Hard as he was on his managers and general managers, Steinbrenner feuded with his players as well, the most notable being Dave Winfield, whom he signed to a then-record 10-year, $23 million free-agent contract in 1980. The ink was barely dry on the deal when Steinbrenner discovered his lawyers had neglected to inform him of cost-of-living clauses in it that greatly enhanced its value. This, in turn, led to a bitter feud between Steinbrenner and his new superstar left fielder that culminated with the Yankee owner’s second suspension from baseball, July 30, 1990, after it was revealed he’d paid $40,000 to a self-described gambler, Howie Spira, to provide dirt to him on Winfield.

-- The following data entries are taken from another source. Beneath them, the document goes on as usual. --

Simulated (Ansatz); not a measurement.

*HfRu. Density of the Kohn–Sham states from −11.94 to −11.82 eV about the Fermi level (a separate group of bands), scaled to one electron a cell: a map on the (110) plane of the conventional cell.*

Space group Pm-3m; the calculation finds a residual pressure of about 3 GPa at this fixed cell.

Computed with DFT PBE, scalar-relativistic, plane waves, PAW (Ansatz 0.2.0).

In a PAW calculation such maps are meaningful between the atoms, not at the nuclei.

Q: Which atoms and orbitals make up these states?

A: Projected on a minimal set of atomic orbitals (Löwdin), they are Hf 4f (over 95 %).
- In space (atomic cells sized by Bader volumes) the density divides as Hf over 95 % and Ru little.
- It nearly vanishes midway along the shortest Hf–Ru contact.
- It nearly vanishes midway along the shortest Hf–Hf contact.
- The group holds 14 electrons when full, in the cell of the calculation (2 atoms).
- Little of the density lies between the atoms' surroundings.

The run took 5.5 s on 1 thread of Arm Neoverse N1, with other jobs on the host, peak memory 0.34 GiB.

Through the years, Steinbrenner had acrimonious fallings out with many of his star players such as Reggie Jackson, Lou Piniella, Goose Gossage, Graig Nettles and Sparky Lyle, only to later patch things up and welcome them back into the Yankee fold. With Yankee icon Yogi Berra, however, the feud was a lasting one. Berra, who Steinbrenner fired as manager just 16 games into the 1985 season, vowed never to return to Yankee Stadium “as long as (Steinbrenner’s) there,” and was estranged from the organization until January of 1999 when a peace pact was finally brokered between the two with Steinbrenner issuing a public apology to him.
And when Steinbrenner wasn’t publicly sparring with his own Yankee underlings, he was seemingly in constant war with commissioners, league presidents, umpires and other team owners and officials. From 1983 until 1995, it was calculated that he’d accrued $645,000 in fines stemming from those feuds. In 1983 alone, Steinbrenner was levied fines totaling $305,000 for various offenses against baseball mankind, as well as being suspended for a week by American League president Lee MacPhail for making derogatory remarks about umpires Darryl Cousins and John Shulock.
If nothing else, Steinbrenner’s public jabs at his many targets of derision and contempt were colorful. He once called White Sox owners Jerry Reinsdorf and Eddie Einhorn “those two pumpkins” and “the Katzenjammer twins” (for which he was fined $5,000). Responding to a 1981 off-the-cuff remark by Mets GM Frank Cashen about Yankee Stadium being “Fort Apache,” Steinbrenner referred to him as “that pus-sy face little man” – a term he used a variation of some 25 years later when he called his Japanese pitching prodigy Hideki Irabu “a fat pus-sy toad.” And during the height of the Yankee-Red Sox hostilities in 2003, he referred to Boston CEO Larry Lucchino as a “chameleon” after Lucchino labeled the Yankees “the evil empire.”